Sharon Norton-Marshall
Director of Norton-Marshall Obsessed Decorating Ltd
Overview
Sharon Norton-Marshall, a participant of the Women in Leadership Programme (Cohort 23), has transformed the way she leads, both in business and in life. With a career spanning construction, trades, and estate agency, Sharon previously ran a spray-painting business alongside her son before returning to the property industry, where her passion truly lies.
Through the Women in Leadership Programme and her ongoing 12-month coaching journey, Sharon has gained a renewed sense of confidence, self-responsibility, and clarity. She’s learned how to create motivation through vision and structure, tackle challenges head-on, and lead with purpose. The experience reignited her love for leadership and inspired her to rejoin a corporate organisation, where she now puts her new skills into practice every day.
“I now have an acute awareness of self‑responsibility. I’m the driver of my life.”
Key Impacts of the Programme
Increased self‑responsibility: Sharon developed an acute awareness of being the driver of her own actions and inactions, directly influencing outcomes.
Handling challenging situations: Applied programme tools under pressure when responding to a dissatisfied client. Her carefully crafted reply not only resolved the issue but secured additional business for her company.
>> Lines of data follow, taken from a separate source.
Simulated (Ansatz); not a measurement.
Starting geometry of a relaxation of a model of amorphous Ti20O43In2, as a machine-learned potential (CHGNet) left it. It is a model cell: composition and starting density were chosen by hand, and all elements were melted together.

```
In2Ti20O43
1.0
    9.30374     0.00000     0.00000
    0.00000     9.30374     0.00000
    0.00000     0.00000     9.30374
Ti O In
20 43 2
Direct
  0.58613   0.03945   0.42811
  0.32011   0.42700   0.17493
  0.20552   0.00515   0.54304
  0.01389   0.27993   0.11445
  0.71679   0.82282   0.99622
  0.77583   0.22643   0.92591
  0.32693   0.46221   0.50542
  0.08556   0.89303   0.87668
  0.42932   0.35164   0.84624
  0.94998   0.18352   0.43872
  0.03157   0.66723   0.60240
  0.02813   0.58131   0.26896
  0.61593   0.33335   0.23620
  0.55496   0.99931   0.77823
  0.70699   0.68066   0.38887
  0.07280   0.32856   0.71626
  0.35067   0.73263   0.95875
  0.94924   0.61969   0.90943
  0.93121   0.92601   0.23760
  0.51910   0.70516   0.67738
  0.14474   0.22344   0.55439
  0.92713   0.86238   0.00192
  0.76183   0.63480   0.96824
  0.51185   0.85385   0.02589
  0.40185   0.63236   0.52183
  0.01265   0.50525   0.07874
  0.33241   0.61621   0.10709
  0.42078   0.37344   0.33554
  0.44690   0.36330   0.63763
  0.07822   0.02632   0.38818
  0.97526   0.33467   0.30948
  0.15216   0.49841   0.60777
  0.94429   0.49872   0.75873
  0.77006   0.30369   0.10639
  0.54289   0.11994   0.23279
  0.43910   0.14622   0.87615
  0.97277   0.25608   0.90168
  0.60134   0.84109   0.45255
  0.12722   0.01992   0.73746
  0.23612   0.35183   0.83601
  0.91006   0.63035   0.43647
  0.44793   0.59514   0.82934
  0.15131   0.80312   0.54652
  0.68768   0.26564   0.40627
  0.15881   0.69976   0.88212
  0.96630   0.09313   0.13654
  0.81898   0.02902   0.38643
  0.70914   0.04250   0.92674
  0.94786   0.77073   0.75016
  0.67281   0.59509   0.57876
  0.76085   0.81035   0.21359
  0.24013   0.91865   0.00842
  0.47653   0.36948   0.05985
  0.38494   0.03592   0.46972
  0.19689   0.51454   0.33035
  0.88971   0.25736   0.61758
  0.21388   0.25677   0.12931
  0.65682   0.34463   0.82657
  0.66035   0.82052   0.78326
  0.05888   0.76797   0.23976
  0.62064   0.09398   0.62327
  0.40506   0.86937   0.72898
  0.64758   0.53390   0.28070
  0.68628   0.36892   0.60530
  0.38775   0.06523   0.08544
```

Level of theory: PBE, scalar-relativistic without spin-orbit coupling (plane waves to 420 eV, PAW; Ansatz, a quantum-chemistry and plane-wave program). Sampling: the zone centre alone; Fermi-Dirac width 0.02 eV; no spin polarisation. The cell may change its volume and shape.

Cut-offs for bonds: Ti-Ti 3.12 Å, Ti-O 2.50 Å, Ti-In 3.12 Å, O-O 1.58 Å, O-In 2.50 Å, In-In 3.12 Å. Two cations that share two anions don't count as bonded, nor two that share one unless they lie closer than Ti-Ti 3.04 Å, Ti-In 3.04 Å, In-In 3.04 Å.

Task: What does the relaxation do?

Challenging with purpose: Now confidently questions unclear or conflicting instructions to drive alignment and clarity, embracing her role as a constructive ‘disrupter.’
Understanding motivation: Learned that motivation is something to be created through vision, systems, and processes, not something people simply ‘have.’
Personal growth: Sharon highlights that the programme gave her practical, relatable skills she had never found elsewhere. She describes the delivery by her coach, Nicky Thackray, as ‘totally invaluable’ and credits the experience with reigniting her passion for leadership.
Conclusion
The Women in Leadership Programme has been transformational for Sharon. She now applies self‑awareness, courage, and structured leadership tools daily in her estate agency career and beyond. Her journey demonstrates the measurable and lasting benefits of investing in leadership development, for individuals and their organisations.
In Her Own Words: Sharon’s Reflections
Sharon opens up about her experience on the Women in Leadership Programme, how it reignited her confidence, and the mindset shifts that continue to guide her every day.
It’s like I now have an acute awareness of self-responsibility, an awareness of being the driver of my life and all of my actions and any non-actions that they are directly contributory to the outcomes, either positive or negative.
It’s like prior to the course, I had some awareness, but now having concise clarity around what we put in has a correlation to the result. It really has been quite a shock, which made me sad I had not discovered it earlier in life. I wonder where I would have been and what I might have achieved if I’d discovered these skills and strategies sooner in life.
Yes, it has. Most recently, there was a great example of how using a toolbox of accumulated learned skills really came to the fore.
My manager was on holiday and my director was also off. I had a very unhappy client challenging us, and he had directed a challenging email to us in which he had alluded to the fact that my manager had acted in a way which was less than professional. One colleague suggested that I left it for when my manager came back as they knew that this client was a tricky client. I also wrestled with, should I involve the director, who is also the business owner, who was also away from the office.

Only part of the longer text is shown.